VIDEO: Research shows poor performance of maths teachers in KZN

Johannesburg - The recommendations of a ministerial task team on the way matrics are taught and tested could set in motion a major shakeup of our education system, reports the Sunday Times.

According to the newspaper, the national senior certificate task team has not yet made its results public but have handed their report over to Basic Education Minister Angie Motshekga.

The task team is believed to have recommended major changes including raising university entrance standards, dropping life orientation classes, raising the matric pass mark to at least 40% in three subjects and making maths a compulsory subject at all schools.

Teachers have also come under the spotlight, with the task team making sweeping recommendations that include teachers who moderate the final matric exam must be appointed using stricter criteria; that teachers marking final exams papers must have the necessary qualifications and expertise and that the way schools award marks during the year must be monitored so that standards can be universally maintained.

The report also suggested sweeping changes to matric maths and maths literacy – with the recommendation that maths be offered at all schools.

The report, drawn up by education academics, has been handed over to the minister but still needs to be put to education union Sadtu, which in the past has been a stumbling block regarding education reform.

Maths teachers fail

This follows the recent findings that matric maths teachers in KwaZuluj-Natal performed dismally when tested with a past matric maths paper, as reported by SAPA.

Research was carried out with 253 teachers in the province to investigate their knowledge of the subject they are teaching.
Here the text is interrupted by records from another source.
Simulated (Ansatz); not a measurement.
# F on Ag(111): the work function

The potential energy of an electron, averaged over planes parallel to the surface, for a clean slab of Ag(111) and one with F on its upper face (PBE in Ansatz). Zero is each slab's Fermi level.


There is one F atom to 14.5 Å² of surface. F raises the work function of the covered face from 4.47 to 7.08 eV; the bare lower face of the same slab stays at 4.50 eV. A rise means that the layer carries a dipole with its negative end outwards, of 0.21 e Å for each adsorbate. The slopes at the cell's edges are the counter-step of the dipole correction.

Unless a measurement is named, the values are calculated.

Teachers got an average mark of 57%, and a quarter of them got below 39%.

The research was published in the "Perspectives in Education Journal" in March and authored by Thokozani Mkhwanazi and Sarah Bansilal from the University of KwaZulu-Natal, and Deonarain Brijlall from the Durban University of Technology.

The difficulty of questions in a maths exam is broken down into four levels, with level four being the most challenging.

The teachers who wrote the test managed an average of 26% on level four questions, which made researchers question how they could be teaching their pupils.

"The results of this study raise concerns about the teaching of maths by (Grade 10 to 12) teachers whose knowledge is so poor," the researchers were quoted as saying.